Full High Court bench finds nobile officium petition by rape complainer competent
A Full Bench of the Appeal Court of the High Court of Justiciary has determined that a nobile officium petition made by a complainer in a rape case after she was not notified of an application by the accused to lead evidence of their sexual history is competent under the doctrine.
The petitioner, RR, claimed that she had only become aware of the application made under section 275 of the Criminal Procedure (Scotland) Act 1995 by the second respondent, LV, four months after it had been partially granted, and that the decision to grant it was unjust. An intervention in the case was made by Rape Crisis Scotland.
The petition was heard by the Lord Justice General, Lord Carloway, and the Lord Justice Clerk, Lady Dorrian, along with Lord Menzies, Lord Malcolm, and Lord Glennie. The petitioner was represented by Bain QC, the Crown by the Lord Advocate, James Wolffe QC, and the second respondent by CM Mitchell QC.

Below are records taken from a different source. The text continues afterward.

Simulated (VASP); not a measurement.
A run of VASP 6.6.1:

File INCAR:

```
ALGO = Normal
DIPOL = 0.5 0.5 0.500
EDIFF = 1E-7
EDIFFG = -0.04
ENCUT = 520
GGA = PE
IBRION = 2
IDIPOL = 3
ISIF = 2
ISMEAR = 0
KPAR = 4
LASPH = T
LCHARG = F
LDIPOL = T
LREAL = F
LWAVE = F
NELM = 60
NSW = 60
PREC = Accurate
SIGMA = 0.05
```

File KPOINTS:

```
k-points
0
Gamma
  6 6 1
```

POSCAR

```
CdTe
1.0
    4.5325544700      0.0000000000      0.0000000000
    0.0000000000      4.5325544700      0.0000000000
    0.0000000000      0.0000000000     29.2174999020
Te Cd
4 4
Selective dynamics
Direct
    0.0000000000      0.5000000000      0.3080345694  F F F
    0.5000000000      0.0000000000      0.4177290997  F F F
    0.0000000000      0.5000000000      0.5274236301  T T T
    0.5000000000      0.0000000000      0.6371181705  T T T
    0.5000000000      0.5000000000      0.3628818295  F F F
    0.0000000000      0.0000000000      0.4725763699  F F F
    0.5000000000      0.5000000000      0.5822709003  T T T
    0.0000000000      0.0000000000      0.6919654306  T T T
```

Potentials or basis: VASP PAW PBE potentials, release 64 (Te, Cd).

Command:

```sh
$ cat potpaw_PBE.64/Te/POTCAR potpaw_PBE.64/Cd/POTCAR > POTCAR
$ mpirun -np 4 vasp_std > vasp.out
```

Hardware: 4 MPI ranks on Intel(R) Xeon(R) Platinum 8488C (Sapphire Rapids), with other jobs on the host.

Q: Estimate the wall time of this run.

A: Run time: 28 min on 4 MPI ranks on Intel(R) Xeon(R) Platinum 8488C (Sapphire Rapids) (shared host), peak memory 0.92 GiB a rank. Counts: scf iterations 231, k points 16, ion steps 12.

The second respondent was accused of raping the petitioner at a hotel in Pitlochry in August 2018. He was indicted to a preliminary hearing on 17 July 2019. The hearing was later postponed until October 2019, when the second respondent made a section 275 application seeking to lead certain evidence at trial.
The evidence that the second respondent sought to lead was, among other things, that he had met the complainer at Wimbledon in July 2018 and later entered into a relationship online, that the complainer had told him that she loved hard sex and was adventurous, and that they had previously engaged in consensual sexual activity during their holiday in Scotland.
The preliminary hearing judge allowed the admittance of evidence that the complainer said she loved hard sex and to be spanked, as well as evidence that they had previously engaged in consensual sexual activity at the hotel. The petitioner was not advised that this application had been made and was only told of it around four months after its partial granting when the Crown sought to precognosce her.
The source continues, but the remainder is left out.